Problem Description

The problem involves determining if there is a permutation of one string (s1) that can "break" a permutation of another string (s2), or vice-versa. The concept of one string breaking another is defined such that, for each index i from 0 to n-1, where n is the size of the strings, the character from the first string at index i is greater than or equal to the character from the second string at the same index when both strings are arranged in alphabetical order.

For example, if s1 is "abc" and s2 is "xya", one valid permutation of s1 that can break s2 is "cba" (since "cba" ≥ "axy"), and hence the output would be True.

To solve this problem, we need to determine if such permutations exist for s1 and s2.

Intuition

A logical approach to solving this problem is to first sort both strings alphabetically. Once we sort them, we would have the smallest characters located at the start and the largest at the end in each string. If s1 can break s2, after sorting, every character in s1 should be greater than or equal to the corresponding character in s2 at each index. Similarly, if s2 can break s1, then every character in s2 should be greater than or equal to the corresponding character in s1 at each index.

The intuition behind sorting is that we are aligning characters in the order of their ranks (based on their alphabetical order), and we are doing a one-to-one comparison between the characters of both strings at corresponding positions. If all characters in s1 are greater than or equal to all corresponding characters in s2, then we conclude s1 can break s2. Otherwise, if all characters in s2 are greater than or equal to all corresponding characters in s1, we conclude that s2 can break s1. If neither of these conditions hold, then no permutation can break the other.

The reason we can use sorting and then linear comparison in this problem is because of the transitive property of the "can break" relationship, which states that if a >= b and b >= c, then a >= c. Thus, we can get away with just sorting the strings and comparing them once rather than looking at every possible permutation of both strings, which would be very inefficient.
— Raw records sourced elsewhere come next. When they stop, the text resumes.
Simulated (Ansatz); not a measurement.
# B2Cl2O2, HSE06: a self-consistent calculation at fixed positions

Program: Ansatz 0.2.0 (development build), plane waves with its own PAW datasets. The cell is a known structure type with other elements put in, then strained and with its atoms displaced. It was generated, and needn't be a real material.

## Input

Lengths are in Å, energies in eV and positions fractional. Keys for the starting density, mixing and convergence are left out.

Learn more about Greedy and Sorting patterns.

Solution Approach

The implementation of the solution follows a simple yet efficient approach, utilizing the Python language's native libraries and features. Here's a step-by-step breakdown:

1. Sort Both Strings: The sorted() function is used to sort s1 and s2 alphabetically. This is a critical step that gets the strings ready for comparison. Sorting is done using an efficient sorting algorithm, typically Timsort in Python, which has a complexity of O(n log n), where n is the number of elements in the string.

   cs1 = sorted(s1)
   cs2 = sorted(s2)

2. Compare Sorted Strings: The zip() function is used to aggregate elements from both sorted lists into pairs, which makes it convenient to compare corresponding characters of cs1 and cs2.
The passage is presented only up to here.